According to health care policy expert Ed Haislmaier of the Heritage Foundation, these grants come with strings attached that increasingly commit the state to creating an Obamacare exchange, not the far more limited entity his organization has promoted. He told Capitol Confidential this is why he recommends states refuse to take this money. (Two that did have since returned it — Kansas and Oklahoma.)
Many free market health policy experts who oppose the PPACA say refusing to create an exchange is one of the most important actions states can take to help bring down the federal health care law, while creating one helps entrench it. Some recent developments have strengthened the case for refusing, or at least waiting until 2013.
The federal law, however, creates a “prisoners dilemma” for governors and legislators: On the one hand, if a state does not create its own Obamacare exchange then the feds will set one up, and lawmakers fear this will mean a loss of state control. Gov. Snyder expressed this concern in his recent message on health care: “I do not support a ‘one size fits all’ federal approach to health reform, which is where we would be if we were to allow the federal government to run a health insurance exchange in Michigan.”

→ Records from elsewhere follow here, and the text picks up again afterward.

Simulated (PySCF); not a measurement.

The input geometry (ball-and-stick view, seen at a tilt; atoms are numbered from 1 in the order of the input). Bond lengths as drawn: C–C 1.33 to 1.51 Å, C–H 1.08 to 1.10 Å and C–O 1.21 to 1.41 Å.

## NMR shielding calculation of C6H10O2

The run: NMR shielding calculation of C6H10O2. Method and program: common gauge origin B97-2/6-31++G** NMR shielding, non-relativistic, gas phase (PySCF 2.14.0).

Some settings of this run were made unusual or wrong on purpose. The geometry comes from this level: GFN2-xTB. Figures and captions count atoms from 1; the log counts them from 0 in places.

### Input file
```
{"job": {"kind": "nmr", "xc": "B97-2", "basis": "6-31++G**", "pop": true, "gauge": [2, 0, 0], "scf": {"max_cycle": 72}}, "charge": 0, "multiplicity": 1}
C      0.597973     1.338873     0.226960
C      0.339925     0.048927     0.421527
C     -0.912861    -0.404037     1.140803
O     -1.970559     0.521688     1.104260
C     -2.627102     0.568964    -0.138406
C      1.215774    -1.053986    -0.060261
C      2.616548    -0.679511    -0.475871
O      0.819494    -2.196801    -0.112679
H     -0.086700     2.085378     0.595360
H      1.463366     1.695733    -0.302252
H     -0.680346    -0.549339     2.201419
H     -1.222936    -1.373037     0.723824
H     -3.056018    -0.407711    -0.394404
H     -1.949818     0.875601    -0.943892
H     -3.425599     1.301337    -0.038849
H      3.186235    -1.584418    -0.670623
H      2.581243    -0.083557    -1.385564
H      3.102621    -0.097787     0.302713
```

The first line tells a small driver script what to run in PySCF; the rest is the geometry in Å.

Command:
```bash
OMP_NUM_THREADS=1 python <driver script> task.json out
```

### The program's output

Case grows for “Just Say No”
But states may retain little if any meaningful “control” even if they do create their own exchanges, because these will have to comply with reams of ever-changing federal regulations, most of which have not even been written yet. The first of four initial installments was released in July; according to the Wall Street Journal: “The word ‘require’ appears 811 times in the 244-page rule and its 103-page supplement. ‘Must’ shows up 580 times — and this is merely HHS’s first batch of exchange mandates…”
In recent weeks the case for “Just Say No” has grown stronger as new flaws have been discovered in the language of the PPACA, possibly caused by the irregular manner in which it was rushed through Congress in March 2010. The first of these involves funding for the alternative federal exchanges: There is none. That is, the law fails to authorize an ongoing funding mechanism.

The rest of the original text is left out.